Radio Interview by Stuart (Stu) Taylor) June 2016
New York Book Festival Interview 2016
Todor Bombov’s science fiction short story Of Rats and Men was an honorable mention at the 2016 New York Book Festival. The festival caught up with the Bulgarian writer to catch up on the scene in his native country and discover his inspirations.
NYBF: What sparked your writing interest?
TODOR BOMBOV: I’ve never thought to be a writer. I’ve just ever loved the books. Still, in my early childish age, I loved the reading, maybe because I was very curious boy. In this, my childish age, I wrote my first verses. And when I began my studies in Varna’s Higher Institute for National Economy, I made my first literary attempts in the poetry genre. I just felt the necessity to put on the white sheet all my thrills and agitations in my mind. But to write the “Rats” story, it was spontaneous and unexpected.
NYBF: As noted, your novella talks about an attack by rats. Why that creature? Did you study them in order to paint a vivid picture of their attack?

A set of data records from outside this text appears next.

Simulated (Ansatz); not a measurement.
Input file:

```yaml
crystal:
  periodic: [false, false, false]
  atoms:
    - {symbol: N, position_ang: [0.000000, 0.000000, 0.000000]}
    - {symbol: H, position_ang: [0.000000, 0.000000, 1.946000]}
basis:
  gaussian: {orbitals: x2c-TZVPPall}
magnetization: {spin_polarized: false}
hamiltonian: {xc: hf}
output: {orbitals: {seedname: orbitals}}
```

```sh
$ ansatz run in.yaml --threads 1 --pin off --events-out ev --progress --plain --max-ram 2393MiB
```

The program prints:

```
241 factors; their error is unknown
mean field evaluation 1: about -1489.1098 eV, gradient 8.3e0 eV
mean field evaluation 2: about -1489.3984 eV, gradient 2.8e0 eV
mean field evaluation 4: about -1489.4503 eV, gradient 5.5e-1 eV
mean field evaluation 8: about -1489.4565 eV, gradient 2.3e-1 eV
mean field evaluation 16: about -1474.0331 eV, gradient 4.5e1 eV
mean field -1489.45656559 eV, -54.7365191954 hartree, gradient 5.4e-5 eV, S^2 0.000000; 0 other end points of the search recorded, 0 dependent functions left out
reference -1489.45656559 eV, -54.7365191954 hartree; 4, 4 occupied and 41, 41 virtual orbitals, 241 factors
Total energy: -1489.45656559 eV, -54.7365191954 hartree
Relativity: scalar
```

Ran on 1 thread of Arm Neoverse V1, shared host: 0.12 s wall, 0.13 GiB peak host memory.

TB: In 1990, I read an article in a magazine that said the Moscow subway’s basements were conquered by enormous fierce rats. It gave me a shock. I was deeply impressed with this idea and it made me begin to ponder human existence. And then I began to study the rats. Indeed, I began to read all about rats. As it turned out, a fact slightly known, rats are the most intelligent creatures after man – before dogs and monkeys! Finally, I arrived at the conclusion that the human race as a dominant species on earth is not guaranteed an infinite span, but might be changed. In this connection, I’d like to turn to all people and governments, to all corporations all over the world – don’t make the air foul, don’t pollute the water, the ground, the mountains and the oceans! Let the time of cleanness come – in the minds and deeds! Otherwise, the Rats come! I’m serious. This menace is real!
NYBF: Tell us about being a writer in your country. Is there a large community of them?
TB: Until 1990, there was a large community of writers in my country, Bulgaria, and they were united in a trade union, or rather something like a craft subordinated to the official totalitarian authority. They were court lackeys that glorified the ex-regime and the top nit in it. After 1990 until now, a quarter century later, the writers are not a large community – they are already neither large, nor a community! Being a writer in my country now – it is a hard occupation. To be a writer today in Bulgaria is a vocation! But maybe this is the eternal fate of the writer – no matter where and when.
NYBF: You mentioned that you are expanding the Rats story and working on something full-length. Tell us about that.
TB: Yes, I have an idea to expand the Rats story to a novel and I even created an outline for that. But now I’m so busy with the printing of my second book, The Socialism. and at the same time the preparation of the third my book, HOMO COSMICUS. Because of that, I have no spare time to begin expanding the Rats story. Perhaps after 1.5 or 2 years, I could.
NYBF: Is science fiction going to be your main focus? Or do you have ambitions in other genres?
TB: In 1981, when I began my studies in Varna’s Higher Institute for National Economy I doubted the socialist system in which I lived. Until the end of my studies in 1985, I had already begun writing the main work of my life, The Socialism, which is a philosophical, economical and political work and which will be published in a couple of weeks in the United States. So, writing sci-fi is not my underlying style and main focus. But I love so much of this genre. My science fiction is more science and less fiction. In this connection, as I mentioned above, after the forthcoming The Socialism, I prepare my next book – the novel HOMO COSMICUS, which is science fiction again, and will be published next year, I hope.
NYBF: Who are some writers you admire and why do you admire them? Any of their styles bleed into your work?
TB: My favorite author in general is Marx – Charlemagne of the modern philosophy and social sciences! I admire him because of his profundity of thought, analytic mind and stigmatizing satire on the contemporary capitalistic world. Of course, here I must add Engels, the alter Ego of Marx, because they both are, in fact, one spirit in two bodies.
In belles lettres – the French writers of the Enlightenment – Molière and Voltaire, because of their wit, subtle irony and inimitable sense of humor; Jack London – because of his adventurous and spirit of freedom of America’s pioneers who dared to blaze the trails in a wild, wild world; Dostoevsky and Bulgakov – because of their philisophical fiction.
In science fiction – Ray Bradbury, Stanislaw Lem, Arthur Clarke, Isaac Asimov- because their science fiction is a speculative fiction, in contrast to the great mass of modern decadent fables. Their sci-fi works wrestle with complex questions and give some true image of the future world. All these great writers irrigated my mind and spirit. But the one who left the deepest imprint on my writer’s style is certainly Marx.